About Me

Born August 4, 1894 in Auburn, New York to William and Alice Beardsley Woodruff Hills. Younger brother Carroll Beardsley Hills and younger sister Mary Day Hills. Educated at St. Paul's School, Concord, New Hampshire and Princeton University, class of 1917

Thursday, June 12, 2008

Letter dated November 8, 1917

Dear Carroll (Paul’s younger brother -Ed)-:
This is a fine time to begin writing to you when I have been away nearly six months and you have never had a line from me but you know how writing is and besides in my letters to Mother I have said practically everything there was and those letters were for the whole family.

Let me begin tho by congratulating you on your birthday today and wishing you many happy returns of the day and all the luck in the world great too that you are going back to Treats (Carroll’s school – Ed.) for from everything I can gather it seems to be a much better place than the Rosenbaum school which the family seems to have had in mind. Enjoy life too along with doing all the work you can and don’t be in a hurry to get into the army. If the war keeps on another three years, it will be plenty time enough and for the present one of us here is a great plenty.
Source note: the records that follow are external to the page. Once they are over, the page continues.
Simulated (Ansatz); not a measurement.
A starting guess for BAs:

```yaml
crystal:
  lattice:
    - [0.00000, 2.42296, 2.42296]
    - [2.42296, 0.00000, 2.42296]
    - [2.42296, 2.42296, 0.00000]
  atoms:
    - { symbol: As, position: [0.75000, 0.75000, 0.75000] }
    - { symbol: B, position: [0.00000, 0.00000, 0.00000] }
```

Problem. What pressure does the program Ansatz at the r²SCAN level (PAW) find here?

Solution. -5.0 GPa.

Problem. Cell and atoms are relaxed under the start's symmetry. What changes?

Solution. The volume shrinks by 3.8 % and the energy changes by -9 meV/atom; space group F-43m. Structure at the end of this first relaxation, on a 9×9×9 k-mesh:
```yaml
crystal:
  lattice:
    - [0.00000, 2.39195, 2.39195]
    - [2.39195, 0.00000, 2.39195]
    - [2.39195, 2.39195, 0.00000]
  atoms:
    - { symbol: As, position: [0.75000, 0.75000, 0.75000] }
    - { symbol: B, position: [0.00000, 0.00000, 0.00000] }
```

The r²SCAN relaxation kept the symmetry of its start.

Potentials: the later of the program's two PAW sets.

My ambulance career drew to a close about the 20th of October. I went to Paris and came out to the American army a week later as a 2nd lieutenant in the 5th field artillery. I was very sorry to leave the ambulance for I imagine there I saw as much or more war than I ever will again and there were a great bunch of boys in the service which itself was great fun not too hard work and quite comfortable. Nevertheless I suppose we must all take our flyer at doing something and I don’t know but what I am better off where I am now if for no other reason than that I am paid and feel that for the first time in my life I am earning some money – can you imagine it, me earning something. It seems like a huge joke especially considering that about all I do is to boss a crew of men around, ride a horse and do problems in mathematics. That last I will admit is worth any amount of money but the others aren’t too difficult.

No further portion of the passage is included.